Irruptions are events that birders, those who feed birds and stores that sell bird seed look forward to.

An irruption occurs when a species migrates to an area in large numbers based on food supply rather than seasonal changes.  

Irruptions occur irregularly.

Sometimes just a few years may go by between irruptions for a certain species, while for others it could be decades.    

Seed-eating birds will irrupt into other areas during years of poor seed production.

The largest irruptions occur when a high-seed production year resulting in a higher-bird population is followed by a poor seed production year.

Seed-eating birds that are known for irruptions in this area are pine and evening grosbeaks, red breasted nuthatch, pine siskins, common and hoary redpolls as well as red and white winged crossbills.  

This winter, the Green Bay area is experiencing a major irruption of common redpolls and a smaller number of pine siskins.

Siskins and redpolls are finches and are in the same genus as the eastern goldfinch.  Goldfinches are found in the area every winter, but this winter the number of common redpolls far exceeds the goldfinches at the feeders. 

Common redpoll

The common redpoll is an attractive little bird, and as the name indicates both the male and female have a red cap on top of their head, with the males having a rose flush on their breast.  

Common redpolls and pine siskins prefer Niger (also spelled Nyjer and also known as thistle) and black oil sunflower seed.

If you are feeding birds and the redpolls have found your feeders, the seed consumption at your feeders will have increased dramatically. 

Mike Steffel, owner of Wild About Birds in Green Bay, said his seed sales have gone up about 40% since the redpolls and siskins arrived.   

Even when there are plenty of spots open on the feeders, many of the redpolls prefer to feed on the ground.

I always sprinkle a little Niger and sunflower on the ground for them.

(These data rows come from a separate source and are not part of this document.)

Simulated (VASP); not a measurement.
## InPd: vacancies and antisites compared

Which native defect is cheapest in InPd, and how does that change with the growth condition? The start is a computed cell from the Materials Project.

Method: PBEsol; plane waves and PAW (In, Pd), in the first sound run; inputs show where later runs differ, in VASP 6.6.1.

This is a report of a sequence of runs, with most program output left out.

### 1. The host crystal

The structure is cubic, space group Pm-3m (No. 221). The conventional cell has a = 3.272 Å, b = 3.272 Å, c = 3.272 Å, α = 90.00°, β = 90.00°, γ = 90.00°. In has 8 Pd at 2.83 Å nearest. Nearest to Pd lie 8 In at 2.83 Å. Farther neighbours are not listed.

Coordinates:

Except in irruption years, the common redpoll spends winters in the boreal forests, composed of pines, spruces and larches, of Canada and the northern United States.  During irruption years, they can be found as far south as Arkansas and Texas.  

The common redpoll nests in the boreal forest, whereas its close relative, the hoary redpoll, nests in the Arctic tundra.

The hoary is lighter colored in general and has unstreaked undertail coverts and less streaking on the sides compared to the common.

The differences are more pronounced in males than in females.

Occasionally, hoary redpolls will be mixed in with commons during an irruption year, but I personally have never seen one.

Pine siskins

Pine siskins have a very thin, pointed beak with a streaked breast.

The males have yellow wing-bars and the females white wing-bars.  

This year is also an irruption year for white-winged crossbills.

On one recent morning, my wife and I were watching our feeders, and a flock of 30-40 birds landed in a tall white spruce in our backyard.

I could tell they were larger than the redpolls, and when I got them in my binoculars I realized they were white-winged crossbills, a thrilling new life-bird for me.  

We were both amazed.

I had always expected that if I were to see white-winged crossbills it would be somewhere up north in a conifer forest and certainly not in my backyard in Green Bay.

Red and white-winged crossbills have crossed bills to enable them to extract the seeds from conifer cones, which make up almost their entire diet.

The crossbills we were watching fed on the white spruce cones for about ten minutes before departing.

If you see a flock of birds land in the top of a conifer and start picking at the cones, get your binoculars on them, it is a good chance that they are white-winged crossbills.

The females are sort of a tawny yellow, while the males are pinkish red.

Both sexes have two very distinctive white wing bars on the forward part of the wing.  

Crossbills rarely come into bird feeders, but will occasionally feed on sunflower seeds.  

Raptors (birds of prey) also experience irruption years when their prey animals are on the low end of their cycle.

Rough-legged hawks, northern goshawks, snowy, short-eared and great gray owls are known to irrupt periodically.  

This winter has been particularly good for rough-legged hawk sightings, and a few people are reporting snowy owls.

I will cover raptor irruptions in more detail in another column.  

This is a great year to see common redpolls and pine siskins.

If you don’t feed birds yourself, visit a friend’s place where they do and you might see these special winter visitors.